Question

The odds in favor of standing first of three students appearing in an examination are $1:2$, $2:5$ and $1:7$ respectively. The probability that either of them will stand first, is
A.$\dfrac{{125}}{{168}}$
B.$\dfrac{{75}}{{168}}$
C.$\dfrac{{32}}{{168}}$
D.$\dfrac{4}{{168}}$

Answer 1

Here, we are required to find the probability of the event that either of the given three students stand first in the examination. To find the probability of the event happening, we will take the first element of the ratio as the numerator and we will take the sum of both the elements of the ratio as the denominator to showcase it as the total probability. And since, these events are mutually exclusive, we will add all the three probabilities to find the required one.
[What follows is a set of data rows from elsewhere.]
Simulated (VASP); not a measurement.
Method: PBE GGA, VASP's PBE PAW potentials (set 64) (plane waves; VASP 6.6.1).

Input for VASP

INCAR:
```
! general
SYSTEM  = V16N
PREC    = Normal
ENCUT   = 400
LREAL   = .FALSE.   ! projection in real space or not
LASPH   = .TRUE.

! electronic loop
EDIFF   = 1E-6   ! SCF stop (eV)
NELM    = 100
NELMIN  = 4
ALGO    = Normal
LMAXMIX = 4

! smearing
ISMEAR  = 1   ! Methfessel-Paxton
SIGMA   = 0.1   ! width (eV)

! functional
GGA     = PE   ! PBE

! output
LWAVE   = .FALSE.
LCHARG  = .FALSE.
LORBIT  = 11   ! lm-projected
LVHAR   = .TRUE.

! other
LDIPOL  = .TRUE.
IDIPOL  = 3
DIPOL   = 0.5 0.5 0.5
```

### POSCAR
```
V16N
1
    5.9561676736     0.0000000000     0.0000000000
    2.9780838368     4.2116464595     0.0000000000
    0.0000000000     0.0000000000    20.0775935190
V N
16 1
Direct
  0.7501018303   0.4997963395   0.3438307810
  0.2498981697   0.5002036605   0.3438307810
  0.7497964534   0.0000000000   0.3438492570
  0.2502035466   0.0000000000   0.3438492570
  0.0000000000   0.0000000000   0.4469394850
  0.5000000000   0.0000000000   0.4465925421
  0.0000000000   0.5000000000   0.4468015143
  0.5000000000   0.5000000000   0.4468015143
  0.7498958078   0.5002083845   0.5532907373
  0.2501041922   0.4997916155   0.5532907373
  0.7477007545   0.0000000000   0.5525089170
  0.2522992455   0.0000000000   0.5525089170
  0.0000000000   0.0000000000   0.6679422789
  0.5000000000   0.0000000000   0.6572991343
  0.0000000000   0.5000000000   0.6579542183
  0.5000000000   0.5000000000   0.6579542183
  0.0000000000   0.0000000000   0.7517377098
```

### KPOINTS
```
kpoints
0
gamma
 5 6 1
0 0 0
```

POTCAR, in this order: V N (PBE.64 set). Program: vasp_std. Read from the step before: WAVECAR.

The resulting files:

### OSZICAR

Complete step-by-step answer:
In the given question, we are provided by ‘odds in favor’ of various events.
By ‘odds in favor’, we mean that it is a ratio of the probability that the specific event will happen to the probability that it will not happen.
Now, let the three students be P, Q and R respectively and the events of them standing first in the examination be A,B and C respectively.
Now, for student P,
Odds in favour $= 1:2$
Hence, the probability of student P to stand first in the examination will be:
$P\left( A \right) = \dfrac{1}{{1 + 2}} = \dfrac{1}{3}$
Similarly, for student Q,
Odds in favour $= 2:5$
Hence, the probability of student Q to stand first in the examination will be:
$P\left( B \right) = \dfrac{2}{{2 + 5}} = \dfrac{2}{7}$
Also, for student R,
Odds in favour $= 1:7$
Hence, the probability of student R to stand first in the examination will be:
$P\left( C \right) = \dfrac{1}{{1 + 7}} = \dfrac{1}{8}$
Now the required probability that either of them will stand first, will be the sum of all three probabilities. This is because all the three events are mutually exclusive.
Therefore,
$P\left( A \right) + P\left( B \right) + P\left( C \right) = \dfrac{1}{3} + \dfrac{2}{7} + \dfrac{1}{8}$
The LCM of 3, 7 and 8 is 168. So, taking LCM on RHS, we get
$\Rightarrow P\left( A \right) + P\left( B \right) + P\left( C \right) = \dfrac{{56 + 48 + 21}}{{168}}$
Adding the terms in the numerator, we get
$\Rightarrow P\left( A \right) + P\left( B \right) + P\left( C \right) = \dfrac{{125}}{{168}}$
Hence, when the odds in favor of standing first of three students appearing in an examination are $1:2$, $2:5$ and $1:7$ respectively. The probability that either of them will stand first, is $\dfrac{{125}}{{168}}$.
Therefore, option A is the correct answer.

Note: Probability is the certainty of the occurrence of an event. A probability of an event can neither be less than 0 nor greater than 1. That means the probability of an event lies between 0 to 1. The probability of a sure event is always 1. Also, by mutually exclusive events, we mean those events which cannot occur at the same time i.e. all the three students cannot stand first in the examination at the same time.